Former AMR chief executive Bob Crandall again stated that merging American Airlines with US Airways will make the Fort Worth-based carrier more competitive, but only if a pilot seniority agreement is in place before they form one company.
Crandall, who spent 13 years as CEO from 1985, recorded the 7-minute message over the weekend which was posted on Sunday on a blog written by an American Airlines pilot who is a check airman and opposes a merger with US Airways.
“I think a merger which would create a larger carrier which could serve more destinations with more frequencies probably makes sense,” Crandall said in the video. “But without cooperation the merger would almost certainly fall far short of expectations and might even cause such serious problems that the company could fail again.”

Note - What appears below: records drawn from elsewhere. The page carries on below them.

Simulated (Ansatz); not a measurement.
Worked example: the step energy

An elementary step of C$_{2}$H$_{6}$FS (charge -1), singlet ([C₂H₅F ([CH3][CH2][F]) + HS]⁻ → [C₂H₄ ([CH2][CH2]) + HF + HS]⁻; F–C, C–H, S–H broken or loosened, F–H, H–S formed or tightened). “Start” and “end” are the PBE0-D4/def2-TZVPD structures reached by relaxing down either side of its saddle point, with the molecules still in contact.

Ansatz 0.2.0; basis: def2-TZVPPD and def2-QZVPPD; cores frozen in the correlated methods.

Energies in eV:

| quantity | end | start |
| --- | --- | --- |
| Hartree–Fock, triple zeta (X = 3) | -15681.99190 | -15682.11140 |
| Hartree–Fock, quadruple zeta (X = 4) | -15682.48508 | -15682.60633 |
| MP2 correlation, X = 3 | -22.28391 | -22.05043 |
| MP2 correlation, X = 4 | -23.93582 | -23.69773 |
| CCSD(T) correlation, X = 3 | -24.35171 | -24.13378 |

Union and management representatives from both American and US Airways have been meeting for the past week to discuss an integration agreement that addresses seniority for pilots. AMR’s board of directors is scheduled to meet on Jan. 9 to further discuss a possible merger.
Speaking directly to the camera, Crandall discussed the problems US Airways has had with integrating two pilot groups since it merged with America West in 2005.
He also warned American pilots not to leave the fate of their professional careers up to an arbitrator.
Under the McCaskill-Bond Amendment passed in 2008, if airline unions cannot come to a seniority agreement in a merger, an arbiter would decide the issue.
“If I were you I would choose to decide for myself and because I think it’s the best bet for a successful and prosperous American — whether independent or merged — I hope that’s what you’ll do,” he added.
Before American filed for Chapter 11 bankruptcy in November 2011, Crandall had advised against merging with another carrier, saying it should concentrate on joint business agreements with British Airways/Iberia and Japan Airlines.